I'm not sure which method to use to model the relationship between two variables ($x$ and $y$) in the experiment described as follows:
- There are 3 variables: $x_{aim}$, $x$ and $y$.
- The value of $x_{aim}$ is set when operating the experiment. However, $x$ and $x_{aim}$ aren't always equal.
- The Pearson's correlation coefficient between $x_{aim}$ and $x$ is about 0.9.
- The Pearson's correlation coefficient between $x$ and $y$ is much less: about 0.5.
- $y$ has a maximum possible value ($y_{max}$) which can't be exceeded.
- Each data point is obtained after setting $x_{aim}$ and reading $x$ and $y$.
Although the Pearson's correlation coefficient between $x$ and $y$ isn't great, it looks like $y$ tends to increase with $x$.
After doing simple linear regressions of $y=f(x)$ and $x=g(y)$ (and converting the latter back as $g^{-1}$, so as to be displayed on the same graph as $f$ for example), both slopes are positive, but the slope of $g^{-1}$ is greater than that of $f$.
Does it make sense to say $x_{max} = f^{-1}(y_{max})$ or $x_{max} = g(y_{max})$? ($x_{max}$ would be reached earlier in the second case.)
Considering that $y$ is bound by $y_{max}$, what can be said about the possible maximum value of $x$ that could be reached?
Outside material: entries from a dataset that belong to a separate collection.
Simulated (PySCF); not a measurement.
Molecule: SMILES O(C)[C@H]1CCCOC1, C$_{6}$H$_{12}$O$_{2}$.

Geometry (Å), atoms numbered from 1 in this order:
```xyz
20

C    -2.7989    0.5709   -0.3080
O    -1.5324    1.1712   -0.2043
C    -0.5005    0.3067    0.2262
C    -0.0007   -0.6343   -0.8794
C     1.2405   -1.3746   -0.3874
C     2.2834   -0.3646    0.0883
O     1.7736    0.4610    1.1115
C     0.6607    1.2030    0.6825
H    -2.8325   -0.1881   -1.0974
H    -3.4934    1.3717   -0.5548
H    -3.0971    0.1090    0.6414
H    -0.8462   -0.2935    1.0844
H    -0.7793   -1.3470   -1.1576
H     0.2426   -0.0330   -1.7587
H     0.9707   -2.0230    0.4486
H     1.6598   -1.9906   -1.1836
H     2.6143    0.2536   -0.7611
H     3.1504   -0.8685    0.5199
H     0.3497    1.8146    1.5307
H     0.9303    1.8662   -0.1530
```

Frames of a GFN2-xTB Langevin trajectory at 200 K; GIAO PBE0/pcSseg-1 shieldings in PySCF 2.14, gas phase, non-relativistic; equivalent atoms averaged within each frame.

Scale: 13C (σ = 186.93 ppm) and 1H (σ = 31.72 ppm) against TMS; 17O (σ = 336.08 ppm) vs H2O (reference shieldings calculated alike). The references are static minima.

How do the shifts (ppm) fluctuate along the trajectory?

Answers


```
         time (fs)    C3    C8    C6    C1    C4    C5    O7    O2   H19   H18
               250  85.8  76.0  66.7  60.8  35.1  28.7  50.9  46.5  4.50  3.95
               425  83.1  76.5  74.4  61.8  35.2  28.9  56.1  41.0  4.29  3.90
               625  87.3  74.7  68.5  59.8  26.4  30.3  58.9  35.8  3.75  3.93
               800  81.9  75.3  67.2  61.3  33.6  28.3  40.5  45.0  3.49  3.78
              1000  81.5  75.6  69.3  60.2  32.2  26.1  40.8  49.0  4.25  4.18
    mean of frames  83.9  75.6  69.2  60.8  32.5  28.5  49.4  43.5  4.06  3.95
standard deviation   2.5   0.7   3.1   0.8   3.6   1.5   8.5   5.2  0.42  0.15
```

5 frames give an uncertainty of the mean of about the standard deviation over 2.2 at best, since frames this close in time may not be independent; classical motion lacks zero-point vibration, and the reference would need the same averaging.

As far as I understand, it makes sense to do a linear regression of the form $y=f(x)$ when $x$ is the independent variable and $y$ is the dependent variable. However, in this context, I'm not sure whether it makes sense to consider that $x$ is independent and $y$ is dependent.
Would a total least square regression be more appropriate? Are there other methods to determine which values of $x_{max}$ can be reached (and with which likelihood)?
(If this matters, $x$ and $y$ don't seem to follow a normal distribution, as more attempts have been made to try to reach higher values of $x$.)